Two factors hindered the development of a prison system in Israel. First, prison systems have historically grown with the development of standing armies and a military establishment. Military garrisons served as prisons and soldiers served as guards. Since a formalized military establishment was a comparatively late development in Israel's history, there were likewise few jails or officials with policing duties. Second, the Old Testament legal ethic was guided by the principle of restitution, and imprisonment would have done nothing to facilitate restitution with the victims of crime.

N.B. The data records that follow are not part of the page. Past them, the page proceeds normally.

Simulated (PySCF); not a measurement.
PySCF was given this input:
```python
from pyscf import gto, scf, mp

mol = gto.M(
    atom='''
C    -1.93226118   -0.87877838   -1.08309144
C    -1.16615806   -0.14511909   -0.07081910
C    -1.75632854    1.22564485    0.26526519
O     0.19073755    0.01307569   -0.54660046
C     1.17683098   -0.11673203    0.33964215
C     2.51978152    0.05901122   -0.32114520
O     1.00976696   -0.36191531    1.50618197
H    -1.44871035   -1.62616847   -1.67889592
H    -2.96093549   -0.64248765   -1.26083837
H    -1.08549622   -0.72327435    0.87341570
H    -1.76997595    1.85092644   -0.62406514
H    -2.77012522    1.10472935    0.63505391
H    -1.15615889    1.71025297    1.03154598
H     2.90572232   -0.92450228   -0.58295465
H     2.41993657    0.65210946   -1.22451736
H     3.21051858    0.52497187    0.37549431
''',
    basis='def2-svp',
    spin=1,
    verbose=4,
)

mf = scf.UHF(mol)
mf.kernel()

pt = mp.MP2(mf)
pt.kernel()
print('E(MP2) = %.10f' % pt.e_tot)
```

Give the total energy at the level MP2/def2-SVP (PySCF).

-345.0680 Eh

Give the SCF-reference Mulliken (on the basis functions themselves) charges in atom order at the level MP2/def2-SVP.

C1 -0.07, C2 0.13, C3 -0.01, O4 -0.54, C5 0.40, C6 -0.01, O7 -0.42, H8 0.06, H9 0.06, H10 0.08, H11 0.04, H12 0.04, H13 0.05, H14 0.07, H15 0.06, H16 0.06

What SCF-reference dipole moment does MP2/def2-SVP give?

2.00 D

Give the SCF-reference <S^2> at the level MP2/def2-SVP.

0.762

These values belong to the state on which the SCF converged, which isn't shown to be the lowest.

"An eye for an eye and a tooth for a tooth" is the verse most often cited as evidence that the Hebrew legal system was based on vengeance. But actual restitution is always the more central concern, being seen as a way of setting things right with one's neighbor and repenting before God. If property was stolen, the property was to be returned. If damage was done to someone's house or fields, the person responsible was to repair it.

But even with the emphasis on restitution, the Old Testament understanding renounced the claim that crime was the responsibility of only a few evil individuals within the society. A breach of law pointed to a crisis in the very fabric of the society.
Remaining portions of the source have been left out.